Gianni Infantino has a favorite venue, and he’s not particularly interested in hearing alternatives. The FIFA president is actively pursuing a plan to award the 2029 Club World Cup to the United States, reportedly without putting the hosting rights through any formal competitive bidding process.
If that sounds familiar, it should. The 2025 Club World Cup, a 32-team tournament set to kick off in the US this summer, was handed to the country through the same route: a FIFA Council decision with no open tender.
## What’s actually being proposed here
The 2029 edition is shaping up to be significantly larger. Discussions have included an expanded format featuring 48 teams, which would make it roughly the size of a full men’s World Cup in terms of participating clubs.
Talks between Infantino and US officials are ongoing. The American side has shown interest, motivated in large part by the commercial infrastructure and relationships being built around the 2026 FIFA World Cup, which the US is co-hosting with Canada and Mexico. No formal commitment has been made yet, because the final host selection isn’t expected until 2027, likely after the FIFA presidential election that year.
## The opposition is getting louder
Multiple FIFA member associations and confederations have pushed back on the approach, characterizing Infantino’s strategy as unilateral and favoring his political allies. The core objection isn’t necessarily to the US as a host, it’s to the process, or the lack of one.
Brazil has formally notified FIFA of its interest in hosting the 2029 edition. That matters because Brazil represents a genuinely competitive alternative: one of the sport’s most storied football nations, a massive domestic market, and a region, South America, that has watched two consecutive Club World Cups go to North America without so much as a public application process being opened.
Regional clubs outside Europe and North America have also expressed reluctance about the tournament continuing to be held in a single market.
## What this means for the tournament’s credibility and commercial future
The Club World Cup, in its expanded 32-team form, is FIFA’s most ambitious attempt to create a genuinely global club competition. Infantino has staked a significant part of his legacy on making it work.
European clubs, particularly the larger ones, have already had complex relationships with the expanded Club World Cup format, with discussions regarding the 2029 edition reportedly supported by major European clubs. Awarding two consecutive editions to the same country, without a transparent process, gives skeptical clubs another talking point when negotiating their participation terms.

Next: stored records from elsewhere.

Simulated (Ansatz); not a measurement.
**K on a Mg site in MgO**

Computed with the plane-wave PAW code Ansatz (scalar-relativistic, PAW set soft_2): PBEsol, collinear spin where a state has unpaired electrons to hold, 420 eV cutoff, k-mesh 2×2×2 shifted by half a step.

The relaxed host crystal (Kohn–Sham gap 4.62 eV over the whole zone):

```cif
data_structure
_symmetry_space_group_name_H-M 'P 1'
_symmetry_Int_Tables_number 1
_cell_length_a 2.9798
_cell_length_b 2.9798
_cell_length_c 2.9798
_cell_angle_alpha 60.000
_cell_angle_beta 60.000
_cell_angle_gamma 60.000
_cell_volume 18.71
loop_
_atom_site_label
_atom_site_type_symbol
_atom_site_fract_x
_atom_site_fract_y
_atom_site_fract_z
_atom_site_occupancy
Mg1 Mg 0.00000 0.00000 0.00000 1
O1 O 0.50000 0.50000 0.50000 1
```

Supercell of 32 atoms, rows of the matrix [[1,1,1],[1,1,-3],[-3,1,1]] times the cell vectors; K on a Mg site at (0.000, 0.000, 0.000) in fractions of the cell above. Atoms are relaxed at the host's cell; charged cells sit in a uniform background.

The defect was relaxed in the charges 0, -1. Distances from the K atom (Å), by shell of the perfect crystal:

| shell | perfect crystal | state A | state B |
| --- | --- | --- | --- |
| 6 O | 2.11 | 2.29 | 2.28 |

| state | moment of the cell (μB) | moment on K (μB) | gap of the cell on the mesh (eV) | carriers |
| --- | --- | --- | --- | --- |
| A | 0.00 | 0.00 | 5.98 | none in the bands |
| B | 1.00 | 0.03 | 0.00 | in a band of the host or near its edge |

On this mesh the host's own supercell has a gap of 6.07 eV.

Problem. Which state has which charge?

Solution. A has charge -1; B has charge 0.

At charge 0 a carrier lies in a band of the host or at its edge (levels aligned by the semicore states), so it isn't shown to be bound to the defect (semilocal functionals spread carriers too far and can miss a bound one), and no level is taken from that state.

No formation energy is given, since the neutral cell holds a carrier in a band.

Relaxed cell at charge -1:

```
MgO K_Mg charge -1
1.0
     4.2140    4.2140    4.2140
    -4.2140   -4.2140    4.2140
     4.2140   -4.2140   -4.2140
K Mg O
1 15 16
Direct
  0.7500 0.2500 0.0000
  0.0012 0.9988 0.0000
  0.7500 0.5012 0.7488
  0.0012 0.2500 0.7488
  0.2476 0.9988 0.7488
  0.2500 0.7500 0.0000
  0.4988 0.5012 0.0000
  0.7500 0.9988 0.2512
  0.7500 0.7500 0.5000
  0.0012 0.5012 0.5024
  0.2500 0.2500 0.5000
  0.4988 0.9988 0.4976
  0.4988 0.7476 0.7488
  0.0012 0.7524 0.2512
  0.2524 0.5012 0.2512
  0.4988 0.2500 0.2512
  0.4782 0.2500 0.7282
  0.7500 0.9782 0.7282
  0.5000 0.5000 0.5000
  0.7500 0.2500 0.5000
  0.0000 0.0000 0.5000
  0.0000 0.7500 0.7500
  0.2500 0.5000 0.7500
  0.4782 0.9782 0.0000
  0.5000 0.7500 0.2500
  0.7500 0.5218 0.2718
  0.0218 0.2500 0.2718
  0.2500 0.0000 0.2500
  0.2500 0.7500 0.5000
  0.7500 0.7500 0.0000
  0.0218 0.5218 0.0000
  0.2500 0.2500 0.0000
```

Brazil as an alternative host would shift the tournament’s center of gravity in ways that matter commercially. South American broadcast rights, sponsorship markets, and fan engagement demographics are distinct from the US market, and a Brazilian edition would test whether the expanded Club World Cup can generate comparable revenue outside North America.
The decision is still two-plus years away, with a host expected to be selected in 2027. What’s clear is that Infantino’s preference is already set, Brazil’s opposition is formally on record, and no bidding process has been initiated.